“All things equally exist, yet they do not exist equally”.

It was as if the chapter Flat Ontology was written in response to my previous blog post.

Initially, I interpreted objects of our reality in a hierarchal structure, where one object was ultimately ‘more real’ than the other. However, the opening sentence of the chapter – all things equally exist, yet they do not exist equally – literally blew my mind, resulting in me writing the quote as my Facebook status and creating a social implosion within my computer’s internal world. * See image below 

This chapter made me realise that by applying a hierarchy to beings, my own ontology applies posthumanist ideas, which then results in correlationist conceit – something which I definitely do not want to be identified with. What Flat Ontology does thus, is make us realise that there is no ‘super object’ and therefore no object that proves worthy of deciding the power of things within our reality. Therefore, granting “all objects the same ontological status” (pg 12). This bridges the gap between the two most present and contradicting idealogies of the contemporary world – scientific naturalism and social relativism. Scientific naturalism’s assumption that one can discover reality through scientific persistence, whereas social relativism’s focus on the descent of machination in human society and its impact on the now, both hold out-dated correlationist views despite the fact that they’re used currently. As both think from a human standpoint, that is the theories are developed by human surrounding humans, they leave out the entirety of an object’s right and agency, not only within the limit of human contact but also within the contact of it with other objects.
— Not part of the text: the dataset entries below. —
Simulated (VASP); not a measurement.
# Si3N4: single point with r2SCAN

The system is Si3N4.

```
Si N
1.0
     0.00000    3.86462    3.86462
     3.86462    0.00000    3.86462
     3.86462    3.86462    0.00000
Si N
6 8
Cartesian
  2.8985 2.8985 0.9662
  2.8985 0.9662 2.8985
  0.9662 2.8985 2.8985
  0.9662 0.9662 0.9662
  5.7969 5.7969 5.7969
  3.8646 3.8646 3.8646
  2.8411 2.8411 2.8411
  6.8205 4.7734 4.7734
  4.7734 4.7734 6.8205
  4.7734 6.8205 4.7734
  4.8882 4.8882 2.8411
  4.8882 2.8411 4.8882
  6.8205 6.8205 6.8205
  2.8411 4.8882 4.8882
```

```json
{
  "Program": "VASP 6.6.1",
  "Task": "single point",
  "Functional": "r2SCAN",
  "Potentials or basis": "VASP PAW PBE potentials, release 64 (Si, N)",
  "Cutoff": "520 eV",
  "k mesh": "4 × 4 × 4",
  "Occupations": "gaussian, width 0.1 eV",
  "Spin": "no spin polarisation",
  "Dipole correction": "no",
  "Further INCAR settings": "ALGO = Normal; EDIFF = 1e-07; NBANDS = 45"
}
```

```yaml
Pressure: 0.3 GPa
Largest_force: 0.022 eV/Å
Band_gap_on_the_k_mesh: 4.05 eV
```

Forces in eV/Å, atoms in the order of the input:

However, the Turing Test further shows how that even when we are mindful to take into consideration the agency of an object, one still employs the characteristics and therefore limitation of human ideology. How can we test the true agency of a computer’s computerism if we compartmentalise its agency with human terminology (‘think’)? How accurately can we study and believe to understand the ‘truth’ to dogs, when the only thing that knows the truth to a dog is the dog itself, which we are unable to communicate with?

Thus, Flat Ontology seeks multitudinous truths, making it “less likely to fall into the trap of system operational overdetermination” consequent to human reasoning.